Calcutta: Former India captain Bishan Singh Bedi, who did his bit for Patiala royal Amarinder Singh of the Congress, in Amritsar, spoke to The Telegraph (from New Delhi) on Saturday evening.

Excerpts...

QYou campaigned for Amarinder, who won from Amritsar on a Congress ticket, thrashing key BJP strategist Arun Jaitley by over a lakh of votes...

A Randhir Singh (former secretary general of the IOA) and I did go to Amritsar for a few days and we were accompanied by some Delhi-based cricketers. I didn’t join any rally by Amarinder, but did speak to the media and meet voters informally.

Were you invited by Amarinder or did you go on your own?

I was invited and I went as a sportsman.

In effect, then, it turned out to be a continuation of the ‘war’ within the proxy-dominated Delhi and District Cricket Association, didn’t it?

(Laughs) I leave it to your good judgement... I went to support one candidate, not to run down another aspirant. Cricket has taught me to be civilised.

What did you, in particular, tell the voters of Amritsar?

I wanted them to know who is the real son of the soil.

You can, then, take some credit for helping Amarinder defeat Jaitley?

I don’t see it as such a big deal. But, yes, fact is that the better person won.

Be honest... Did you expect Amarinder to win...

Look, Amarinder is a former chief minister of Punjab and knows the state inside out. He ran a hard campaign and got rewarded.

Did Jaitley and you cross paths in Amritsar?

No.

Would the BJP have retained Amritsar had Navjot Singh Sidhu again been given a ticket?

It’s an interesting question. During my interactions with the locals there, I did note that they saw Sidhu as one of their own. They would’ve been happy to again have him as a candidate. A sense of belonging matters.

There was talk that the Aam Aadmi Party (AAP) wanted you to contest as its candidate...

Well, there was some talk... AAP wanted me to fight from Amritsar, but nothing got finalised. In any case, politics isn’t my cup of tea.

[AAP eventually fielded Dr Daljit Singh, who polled over 80,000 votes.]

What’s your take on the BJP’s phenomenal showing in the general election?

To get 282 seats on its own is a tremendous mandate and, now, the BJP can’t offer excuses. It will have to deliver, plain and simple.

Did the numbers, both for the BJP and the Congress, take you by surprise?

At my age (67), nothing surprises. I neither get shocked, nor do I get surprised.

Your thoughts on Narendra Modi, our next Prime Minister...

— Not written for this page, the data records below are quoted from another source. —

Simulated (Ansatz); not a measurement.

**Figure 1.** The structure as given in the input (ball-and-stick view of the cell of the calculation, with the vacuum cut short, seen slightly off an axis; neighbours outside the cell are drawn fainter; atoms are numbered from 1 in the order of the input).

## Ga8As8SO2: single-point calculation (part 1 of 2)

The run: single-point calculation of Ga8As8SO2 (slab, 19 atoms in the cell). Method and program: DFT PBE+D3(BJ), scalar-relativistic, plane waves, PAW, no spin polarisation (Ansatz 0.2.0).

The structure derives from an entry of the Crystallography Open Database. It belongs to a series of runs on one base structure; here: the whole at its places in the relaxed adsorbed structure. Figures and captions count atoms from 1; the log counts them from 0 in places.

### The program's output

I’d like to wait and see how Modi performs... What’s amazing is that he put in such a physical effort, campaigning across the country. Indeed, the energy he showed seemed almost unreal. One has to admire him for travelling to just about every nook and corner of India. Credit to his team as well.

What would best sum up Modi?

Oh, it wouldn’t be fair for me to sum up somebody I hardly know. I don’t wish to go by impressions.

In recent times, outgoing Prime Minister Manmohan Singh got brickbats in plenty. Will subsequent generations judge him more kindly?

I think so, yes. We have to remember that politics was never Singh’s strength... He’s a technocrat, with a good feel of economic issues.

But the economy took a hit in his second innings...

Why forget what Singh did between 2004-09?

What’s your message for the Congress, which has been decimated?

It’s not for me to give anybody in politics a message... Look, when I don’t offer suggestions to the Indian cricket team, why should I even think of saying something to the Congress?

Priyanka Gandhi Vadra comes across as more charismatic than her brother, Rahul...

That’s the perception... I agree Priyanka is a very charismatic lady. However, beyond that, I wouldn’t like to comment.

Politically, where do you stand?

I have no leanings.

None at all?

No leanings.

The No.1 lesson from the general election...

That you can’t take the Indian voter for a ride. Today, the electorate is mature and can see through things. The Indian voter has turned intelligent.

Did the nine-phase exercise leave you fascinated?

(Laughs) We’ve just seen the most fascinating political Test match, certainly more absorbing than the wretched IPL!

Could a change at the Centre affect the Board of Control for Cricket in India (BCCI)?

Don’t know how, but the BCCI does need a shake-up... If there can be a massive upheaval in New Delhi, then why not in the BCCI?

Finally, are you happy that Justice (retd) Mukul Mudgal and his panel will probe 13 individuals, including Narayanswamy Srinivasan?

The Supreme Court has taken the best way forward... It has given Justice Mudgal all the powers to get to the bottom of it all. He’s a genuine, magnificent person and has nothing but the good of Indian cricket at heart. I’m delighted with Friday’s development.